Does an Employment Tribunal, in deciding whether an employee who lives and works abroad is able to raise a claim of unfair dismissal in the UK, have to make a comparison between the employee’s connection with Great Britain and the employee’s connection with the foreign country?  No, said the Court of Appeal in the case of Creditsights Limited –v- Dhunna.

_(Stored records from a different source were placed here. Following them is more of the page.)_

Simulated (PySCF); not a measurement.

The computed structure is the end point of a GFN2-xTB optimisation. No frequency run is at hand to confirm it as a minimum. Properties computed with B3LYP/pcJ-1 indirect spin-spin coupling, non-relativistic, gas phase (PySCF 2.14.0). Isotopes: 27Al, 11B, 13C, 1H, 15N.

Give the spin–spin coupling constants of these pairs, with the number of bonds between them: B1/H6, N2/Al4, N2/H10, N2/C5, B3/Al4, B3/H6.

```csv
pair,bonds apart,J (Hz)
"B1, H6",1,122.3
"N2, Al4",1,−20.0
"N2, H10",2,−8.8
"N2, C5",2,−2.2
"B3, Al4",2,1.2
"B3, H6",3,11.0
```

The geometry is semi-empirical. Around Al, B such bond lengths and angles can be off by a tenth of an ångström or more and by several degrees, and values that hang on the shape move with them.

Mr Dhunna was employed by the UK subsidiary of a US company providing independent investment research to investors around the world.  Mr Dhunna was initially based in London and was subsequently transferred to Dubai.  When the Dubai office closed, Mr Dhunna to Singapore was dismissed and he raised a claim of unfair dismissal.  When deciding whether it had jurisdiction to hear Mr Dhunna’s claim, the Employment Tribunal (ET) concluded that Mr Dhunna had severed his links with the UK when he moved away and the he had only remained on the payroll of the UK subsidiary and received administrative support from them for Creditsights’ convenience.  Accordingly, the ET determined that Mr Dhunna did not have a sufficiently strong connection to Great Britain and with British employment law to allow his claim to proceed.  This decision was overturned by the Employment Appeals Tribunal (EAT), which held that the ET should have compared the strength of Mr Dhunna’s connections with Great Britain and British employment law with the strength of his connections with Dubai.  However, Creditsights Limited appealed against this decision and the Court of Appeal overturned the EAT’s decision, stating that such a comparative exercise was not necessary.  

The Court of Appeal confirmed that the general rule regarding the territorial jurisdiction of section 94(1) of the Employment Rights Act 1996 (the right not to be unfairly dismissed) is that an employee who is living and working, or is based, abroad at the time of his dismissal will not be covered, unless, he can demonstrate that he has a much stronger connection with both Great Britain and with British employment law than with any other system of law.  This means that in practice, for employees who live and work abroad, the ET must compare the employee’s connection with both locations and systems of law.  However, this case made it clear that the relative merits of the competing systems should not form part of that assessment.  The aim of the exercise is only to determine whether the employee will fall under the exception to the territorial jurisdiction rule by demonstrating that he has a stronger connection with Great Britain and British employment law, not to determine which legal system will be more favourable to the employee.  

Employers deploying individuals overseas should therefore be mindful of what “connection(s)” the employee retains with the UK as this will have a bearing on whether or not the employee will be able to establish jurisdiction in a UK Employment Tribunal.